Hi Mason,

On Fri, Jan 18, 2019 at 6:55 AM Mason Yang <masonccy...@mxic.com.tw> wrote:
> Add a driver for Renesas R-Car Gen3 RPC-IF SPI controller.
>
> Signed-off-by: Mason Yang <masonccy...@mxic.com.tw>
> Signed-off-by: Sergei Shtylyov <sergei.shtyl...@cogentembedded.com>

Thanks for the update!


> --- /dev/null
> +++ b/drivers/spi/spi-renesas-rpc.c
> @@ -0,0 +1,800 @@

> +static int rpc_spi_xfer_message(struct rpc_spi *rpc,
> +                               struct spi_transfer *t)
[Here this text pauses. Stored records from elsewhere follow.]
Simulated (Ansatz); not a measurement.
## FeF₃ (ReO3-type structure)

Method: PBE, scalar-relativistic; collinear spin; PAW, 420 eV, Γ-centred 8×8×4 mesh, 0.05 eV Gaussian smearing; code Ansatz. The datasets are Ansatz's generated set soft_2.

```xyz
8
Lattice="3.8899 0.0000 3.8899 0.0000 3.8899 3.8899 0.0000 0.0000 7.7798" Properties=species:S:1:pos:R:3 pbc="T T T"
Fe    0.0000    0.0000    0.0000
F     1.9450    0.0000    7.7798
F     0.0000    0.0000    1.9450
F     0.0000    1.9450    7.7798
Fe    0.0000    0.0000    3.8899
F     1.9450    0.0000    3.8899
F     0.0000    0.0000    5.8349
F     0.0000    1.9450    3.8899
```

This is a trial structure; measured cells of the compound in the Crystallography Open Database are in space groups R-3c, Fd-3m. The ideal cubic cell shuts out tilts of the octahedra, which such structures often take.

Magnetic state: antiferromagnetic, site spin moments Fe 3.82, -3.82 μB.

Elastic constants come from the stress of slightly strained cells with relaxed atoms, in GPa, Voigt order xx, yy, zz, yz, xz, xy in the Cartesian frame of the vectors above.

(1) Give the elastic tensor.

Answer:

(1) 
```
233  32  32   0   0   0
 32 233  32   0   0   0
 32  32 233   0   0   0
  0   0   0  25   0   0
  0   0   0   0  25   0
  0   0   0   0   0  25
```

As "t" is not an arbitrary transfer, but the last transfer containing the
actual data, I'd call it "last", or "data_xfer".

> +{
> +       int ret;
> +
> +       ret = rpc_spi_set_freq(rpc, t->speed_hz);
> +       if (ret)
> +               return ret;
> +
> +       ret = rpc_spi_io_xfer(rpc,
> +                             rpc->xfer_dir == SPI_MEM_DATA_OUT ?
> +                             t->tx_buf : NULL,
> +                             rpc->xfer_dir == SPI_MEM_DATA_IN ?
> +                             t->rx_buf : NULL);
> +
> +       return ret;
> +}
> +
> +static int rpc_spi_transfer_one_message(struct spi_controller *ctlr,
> +                                       struct spi_message *msg)
> +{
> +       struct rpc_spi *rpc = spi_controller_get_devdata(ctlr);
> +       struct spi_transfer *t;

Likewise.

> +       int ret;
> +
> +       rpc_spi_transfer_setup(rpc, msg);
> +
> +       t = list_last_entry(&msg->transfers, struct spi_transfer,
> +                           transfer_list);
> +
> +       ret = rpc_spi_xfer_message(rpc, t);

As this function is small, perhaps just inline it here?
IMHO that makes the flow clearer.

> +       if (ret)
> +               goto out;
> +
> +       msg->status = 0;
> +       msg->actual_length = rpc->totalxferlen;
> +out:
> +       spi_finalize_current_message(ctlr);
> +       return 0;
> +}

The rest looks good to me, thanks!

Gr{oetje,eeting}s,

                        Geert

-- 
Geert Uytterhoeven -- There's lots of Linux beyond ia32 -- ge...@linux-m68k.org

In personal conversations with technical people, I call myself a hacker. But
when I'm talking to journalists I just say "programmer" or something like that.